Apple has released the public beta for Yosemite OS X 10.10.3. Users can test-drive the new Photos app, included in the build, which is set to replace iPhoto, and works well with the iCloud Photo Library.
The new Photos App is the main highlight of OS X 10.10.3 (build 14D87), along with the usual bug fixes. The new Photos app includes a simple but beautiful design that lets you focus on your photos and videos. Any changes made to the photos and videos are synced quickly to the iCloud Photos Library and reflected on any other iOS devices that are using the same iCloud account. Integration with iOS content is very deep – the app clearly marks slo-mo videos, burst photos, panoramas and time lapse and they show up in the same was as on the iOS device. iCloud Photo sharing is also baked in so content can be shared either publicly online, or with other iCloud users.

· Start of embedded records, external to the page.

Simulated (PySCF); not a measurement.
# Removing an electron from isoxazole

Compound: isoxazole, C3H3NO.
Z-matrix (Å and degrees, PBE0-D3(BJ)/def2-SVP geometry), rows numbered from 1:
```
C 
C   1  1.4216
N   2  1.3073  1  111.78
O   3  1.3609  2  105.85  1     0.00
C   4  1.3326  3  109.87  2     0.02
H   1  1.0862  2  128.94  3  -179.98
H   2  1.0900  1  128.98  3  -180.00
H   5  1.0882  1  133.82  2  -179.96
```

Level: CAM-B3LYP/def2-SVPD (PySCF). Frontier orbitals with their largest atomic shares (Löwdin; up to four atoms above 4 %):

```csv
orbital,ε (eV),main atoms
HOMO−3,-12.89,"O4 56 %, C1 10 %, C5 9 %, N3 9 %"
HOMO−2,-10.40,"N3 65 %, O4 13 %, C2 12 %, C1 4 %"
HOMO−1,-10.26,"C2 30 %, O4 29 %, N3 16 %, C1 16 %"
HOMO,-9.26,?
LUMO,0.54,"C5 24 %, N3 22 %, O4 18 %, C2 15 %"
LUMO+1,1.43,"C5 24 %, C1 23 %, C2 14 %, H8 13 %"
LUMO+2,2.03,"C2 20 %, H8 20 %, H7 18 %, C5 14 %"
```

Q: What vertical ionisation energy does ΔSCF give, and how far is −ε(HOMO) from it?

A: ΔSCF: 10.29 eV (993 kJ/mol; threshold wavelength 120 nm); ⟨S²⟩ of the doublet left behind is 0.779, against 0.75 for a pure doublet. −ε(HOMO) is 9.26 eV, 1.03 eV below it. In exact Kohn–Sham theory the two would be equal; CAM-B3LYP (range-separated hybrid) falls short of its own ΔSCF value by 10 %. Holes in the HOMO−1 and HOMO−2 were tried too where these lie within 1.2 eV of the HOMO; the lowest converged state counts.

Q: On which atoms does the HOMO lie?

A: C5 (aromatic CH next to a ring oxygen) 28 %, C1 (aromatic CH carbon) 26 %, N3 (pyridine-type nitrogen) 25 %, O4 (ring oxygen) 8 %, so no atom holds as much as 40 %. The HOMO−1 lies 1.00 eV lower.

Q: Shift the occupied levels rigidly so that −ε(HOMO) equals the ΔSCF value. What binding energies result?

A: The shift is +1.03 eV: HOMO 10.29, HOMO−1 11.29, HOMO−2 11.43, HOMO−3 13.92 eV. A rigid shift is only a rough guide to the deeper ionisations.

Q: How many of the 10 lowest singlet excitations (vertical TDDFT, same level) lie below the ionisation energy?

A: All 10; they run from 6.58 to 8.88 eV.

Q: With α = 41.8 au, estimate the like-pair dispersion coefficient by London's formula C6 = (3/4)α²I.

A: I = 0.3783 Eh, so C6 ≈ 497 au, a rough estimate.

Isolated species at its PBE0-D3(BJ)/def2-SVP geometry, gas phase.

RAW file support and editing is also built right in to the Photos app and the files are also backed up to the iCloud library. A space feature in the new Photos app is that you can chose to either store all original photos or videos on your local Mac drive or you can chose to optimise your Mac Storage so originals will only be stored locally if enough storage space is available.
The sections in the Photos app reflect their iOS counterparts: Photos, Shared, Albums. A new Projects section is included in the Mac version, using which users can select their photos and create a book, card, calendar, prints or slideshows. Facial recognition is also included, similar to how it was in iPhoto, but it does not sync with the Photos app on iOS.
Apple provides 5GB free iCloud storage to every ID but more space can be purchased for a very low price: 20 GB: $0.99, 200 GB: $3.99, 500 GB: $9.99 and 1 TB: $19.99. Since photos and videos are all backup up to iCloud, 5GB fills up very quickly so at least 20GB is recommended.
Interested users can sign up for the public beta by going to Apple’s website ( link below ) and enrolling their Mac. It is important that your Mac is backed up before the beta is installed. An Apple ID is needed to sign up for the public beta. After that, users would need to download the ‘Download Beta Access Utility’ from Apple and enroll their Mac. Once enrolled, the Mac App Store would open up and the beta would show in the updates pane which can then be downloaded and installed.